The World Match Play Championship has not even started yet, but already Cisco Systems have a winner on their hands. Senior Cisco executive Rob Lloyd and three fellow team-members drew the trump card from their sleeves when they were put alongside Ernie Els in the pro-am on Wednesday and emerged victorious.
Lloyd, the group vice-president, Enterprise Small/Medium Lines of Business and Channel Operations, Europe Middle East and Africa, joined Pekka Ala-Pietila, Peter Bertrum and Joe Bova and, of course, the mighty Els, to win the curtain-raising event to the 37th World Match Play.
Furthermore, Keith Fox, vice-president of corporate marketing, was in the team led by Bob May that finished third. It looks like being a good week for Cisco.
The World Match Play Championship, the autumn matchplay showpiece on the West Course, has produced some memorable matches in its distinguished
history, and there is no reason to suspect that this year will be any different.
This year's event has something of everything -- youth in the persons of Sergio Garcia and Adam Scott, both 20, experience in the form of the defending champion, Colin Montgomerie - who today played with Bill Nuti, Cisco's Senior Vice President of EMEA - Nick Faldo and Vijay Singh and a healthy sprinkling of players who fall neatly in age and achievement between the two.
The match that is most eagerly awaited is the first-round encounter on Thursday morning between Darren Clarke and Faldo. Clarke, whose fifth seeding is a reflection of his world ranking of eleventh, has a match play victory over Tiger Woods under his belt this year and goes into the match as a warm favourite against the two-times winner of the Championship.

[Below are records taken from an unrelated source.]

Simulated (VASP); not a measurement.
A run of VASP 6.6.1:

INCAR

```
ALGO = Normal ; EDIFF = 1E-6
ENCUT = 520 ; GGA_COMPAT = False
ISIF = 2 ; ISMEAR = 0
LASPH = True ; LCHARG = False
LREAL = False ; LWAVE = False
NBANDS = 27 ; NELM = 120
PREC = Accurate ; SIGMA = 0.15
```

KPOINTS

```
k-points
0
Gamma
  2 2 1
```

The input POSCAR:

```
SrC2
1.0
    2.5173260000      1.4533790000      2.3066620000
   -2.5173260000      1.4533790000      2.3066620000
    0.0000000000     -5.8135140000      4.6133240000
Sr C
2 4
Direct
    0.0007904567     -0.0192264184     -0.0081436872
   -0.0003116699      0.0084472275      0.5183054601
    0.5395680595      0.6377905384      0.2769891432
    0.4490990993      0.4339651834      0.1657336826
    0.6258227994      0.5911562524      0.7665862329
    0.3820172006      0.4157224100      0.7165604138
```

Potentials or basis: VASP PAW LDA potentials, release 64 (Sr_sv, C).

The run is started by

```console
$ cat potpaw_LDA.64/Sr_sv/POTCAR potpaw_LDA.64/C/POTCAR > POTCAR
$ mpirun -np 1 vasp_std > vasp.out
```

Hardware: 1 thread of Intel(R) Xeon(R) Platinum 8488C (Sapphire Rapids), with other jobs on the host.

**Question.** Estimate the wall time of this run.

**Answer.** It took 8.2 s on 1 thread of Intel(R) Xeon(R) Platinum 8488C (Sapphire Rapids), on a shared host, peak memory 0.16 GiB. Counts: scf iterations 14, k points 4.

However, Faldo has been showing greatly improved form in the last few months following a barren spell and will be powerfully supported by the gallery. There is nothing a golfer likes more than a champion, and Faldo, six times a major championship winner, is that beyond a doubt. The winner will go on to meet Singh in the second round on Friday.
Garcia and Scott, meanwhile, will provide spectators with the chance to see two of the finest young players in the world slug it out head-to-head. Although Garcia is the same age as Scott, he has achieved more then the
willowy Australian, but Scott will not be frightened by the Spaniard's reputation. Lee Westwood awaits the winner of their match.
Padraig Harrington, who plays Bob May, the only American in this year's field, will have revenge on his mind, no matter how much he protests to the contrary. The jovial Dubliner was beaten 7 and 6 by Montgomerie in the semi-final last year, and he will be keen to grab the chance to redress the balance this time round.
The fourth match in the first round is really too close to call. Thomas Bjorn, with top-three finishes in the Open Championship and US PGA Championship this season, is in a rich vein of form and Goosen is finding his own best game again after losing his way a little at the start of the year.
Whoever prevails in this one will have the dubious privilege of taking on the power of Els. The big South African, known as The Big Easy, is the second seed and, furthermore, won this Championship three years running from 1994.
His deceptively laid-back demeanour conceals a competitive spirit that is made of case-hardened steel -- he and Montgomerie are the players to beat in
this, the latest in a long line of classic World Match Play Championships.